In addition, the Comcast cable hub required for cable casting is a structural and economic reality. It is $100 per foot to run a connection to our facility from the nearest cable hub. Further, many negotiations fell apart due to tenuous funding partnerships caused by shifts in town governance, town managers, and school superintendents over the past few years.

We are not complaining — life happens — but the existential need to move our operations requires us to cut through the storm and stress of everything that is going on in Amherst to secure the best site possible and as quickly as we can within our financial constraints. We purchased property on Main Street in the center of town for $340,000 in 2013, and intend to submit a revised plan to the Planning Board in two months that we hope will be approved. We will do whatever we can to make the building exterior and overall design compatible with the historic district where the land is located.

Amherst as a community must continue to move forward while respecting the past. Life is change. Amherst Media helps democracy work as the town’s provider of Public-Education-Government coverage on cable television. As part of the democratic process, we welcome community input and will do our best to respond in our revised plan to the valuable comments and suggestions we have received.

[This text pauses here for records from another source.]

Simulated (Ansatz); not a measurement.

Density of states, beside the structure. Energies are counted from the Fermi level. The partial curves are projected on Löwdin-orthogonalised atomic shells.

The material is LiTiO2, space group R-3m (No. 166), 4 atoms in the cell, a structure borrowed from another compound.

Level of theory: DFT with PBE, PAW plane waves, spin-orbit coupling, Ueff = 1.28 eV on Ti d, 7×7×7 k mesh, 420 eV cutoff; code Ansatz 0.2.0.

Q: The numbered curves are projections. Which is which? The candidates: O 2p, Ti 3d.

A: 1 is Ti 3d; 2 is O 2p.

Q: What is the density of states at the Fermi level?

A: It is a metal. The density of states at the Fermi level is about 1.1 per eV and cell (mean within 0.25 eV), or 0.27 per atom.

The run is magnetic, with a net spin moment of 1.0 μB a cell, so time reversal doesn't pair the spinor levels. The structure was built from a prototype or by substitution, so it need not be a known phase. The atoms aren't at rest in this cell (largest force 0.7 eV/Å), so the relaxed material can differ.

The new facility will be an asset to the town and to the historic district. As a nonprofit with very limited resources targeted for operation of our facility, we rely on funding from memberships, a small portion of funding from cable subscriptions, and donations from supporters who believe in our mission. We respect the hard work required to create and maintain Amherst’s Dickinson Historic District. As media people, we must strive to address public concerns. At the same time, we must serve the community by continuing to cover cultural, educational, and political events such as local elections, “A Window into ARPS,” “Tour of the Hitchcock Center,” recording and broadcasting School Committee and government meetings like Town Council and the Planning Board, as well as continuing to produce popular, award-winning children’s programs such as “The Curious Giraffe.”

We ask the people of Amherst to work in partnership with us to develop solutions that will preserve the town’s cultural aspirations and preserve a 43-year-old community-driven organization that represents, in action, the democratic values and principles that first founded local cable access. We are moving forward and asking for your patience as concerned and engaged citizens.

Our next appearance before town boards is May 29, when we will present our design based on the guidance and suggestions of the Local Historic District Commission and the Planning Board.

We are recruiting architects with experience in historic design and preservation, and look forward to working with the district and the larger community to help make the building a reality.


Editor’s Note:  a version of this column appeared in the April 5 edition of the Amherst Bulletin.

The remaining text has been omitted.